WHOOPS!  I put next week's tastings on the blog instead of tonight's tastings!  My mistake.  Tonight....

San Francisco hosts Templeton Rye.

Redwood City hosts Dave Smith and his Firelit spirits.  PLUS......Dave will have a sneak peak at the new Faultline Gin!!

Next week will be Glenfarclas and Laphroaig.

Tastings start at 5 PM and go until 6:30 PM.

Free of charge!

-David Driscoll


Sovereign Testimonials

If you haven't met Kyle Kurani, he's the other spirits guy at the Redwood City store.  He's the person on the floor talking about booze while I'm on the phone talking to vendors.  Kyle knows a ton about whisky and he's got a lot to say concerning it.  If you've ever wondered about what other K&L staff members think about our exclusive casks, here's a quick look into their point of view regarding the four new Sovereign whiskies that just arrived.  Jeff Garneau, our resident Bordeaux expert in Redwood City, also chimes in from the wine drinker's perspective.

-David Driscoll


Sovereign Impressions

I've been a little anxious as of late.  More so than I usually am.  I've found myself tossing and turning at night, worrying in my free time, my thoughts scattering from here to there.  Part of the anxiety was due to the increasing activity we're seeing with distilled spirits here at K&L - more orders, more requests, more work, more responsibility.  Most of it, however, was stemming from the drama surrounding the Sovereign single malts.  It had been almost a year since David OG and I met with the Laing brothers in their Glasgow office, tasting barrel samples and discussing ideas for a new American independent label.  Now, with only a few days until their long-awaited arrival, I was beginning to fear the whiskies might taste different than we remembered them.  So many people had reserved the Caol Ila 30 in advance, hopes high for a great deal on an ancient Islay expression, but I could barely remember tasting it myself!  Not to mention the fact that we were bringing in two single grain whiskies (as if the public would even be interested in one!) that were so wacky all we did was giggle every time we sipped them.
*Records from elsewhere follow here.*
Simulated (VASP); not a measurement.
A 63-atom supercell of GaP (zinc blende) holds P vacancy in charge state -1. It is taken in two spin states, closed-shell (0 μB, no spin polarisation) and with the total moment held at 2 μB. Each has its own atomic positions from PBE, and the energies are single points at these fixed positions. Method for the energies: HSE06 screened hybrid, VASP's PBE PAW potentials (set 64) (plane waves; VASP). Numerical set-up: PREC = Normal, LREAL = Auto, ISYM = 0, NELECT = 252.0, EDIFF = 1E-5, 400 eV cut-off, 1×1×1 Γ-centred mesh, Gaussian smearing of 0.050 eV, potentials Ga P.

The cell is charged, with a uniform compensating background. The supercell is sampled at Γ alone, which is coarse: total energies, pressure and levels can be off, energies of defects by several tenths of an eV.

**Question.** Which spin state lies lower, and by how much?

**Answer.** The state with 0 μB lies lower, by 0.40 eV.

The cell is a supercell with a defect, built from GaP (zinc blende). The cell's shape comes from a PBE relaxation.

Now facing a real life business situation, with customer expectations riding the trust they bestowed upon us, I was beginning to dread my eventual encounter with the Sovereign malts.  I always go through a bit of second guessing when a cask arrives - "What if it isn't as good as I remember?" - but these whiskies were risky from the beginning.  We were riding a wave of confidence when we selected these barrels, believing that the whisky geek crowd would revel in the bold character these whiskies exuded.  Nonetheless, the decision to purchase all four was dangerous because all of them are less inclusive than any project we've previously engaged in.  Now, almost a year later, facing the consequences of choices made long ago, my developing business maturity was causing me serious dread. 

What were the four whiskies that left me panic-stricken upon their immediate arrival? 1965 Caledonian - a single grain whisky from a large and legendary facility closed forever in 1988 by Diageo.  1990 Girvan - another whisky made from unmalted cereal grains.  2000 Bowmore - an oddball sherry cask with so much character that it may be too over the top for some.  1980 Caol Ila - a thirty year old beauty from the Islay giant with expectations through the roof.  Would they be too weird?  Too underwelming?  Too wacky?  About an hour ago, I drove to the store on my day off to meet the delivery truck and pop four corks on bottles we had been expecting months ago.  Now, sitting in my living room post-tasting, typing this article, I am breathing easier.  In fact, I'm quite giddy.  The malts are dynamite.  Here's the quick review from our second meeting:

1990 Girvan 21 Year Old Single Grain Whisky - Tingly, sweet vanilla right on the entry - really taking the front palate to task with caramel and oak.  Big richness that teases you because it's still grain.  The mid-palate thins out a bit and the back end is more dry and herbal.  This is classic grain whisky - it's like taking the backbone out of Johnnie Walker Blue and offering it as a separate entity.  This will make a fantastic intro to grain whisky for those looking to discover the true foundations of Scotch.  Easy, accessible, and tasty.  Very enjoyable.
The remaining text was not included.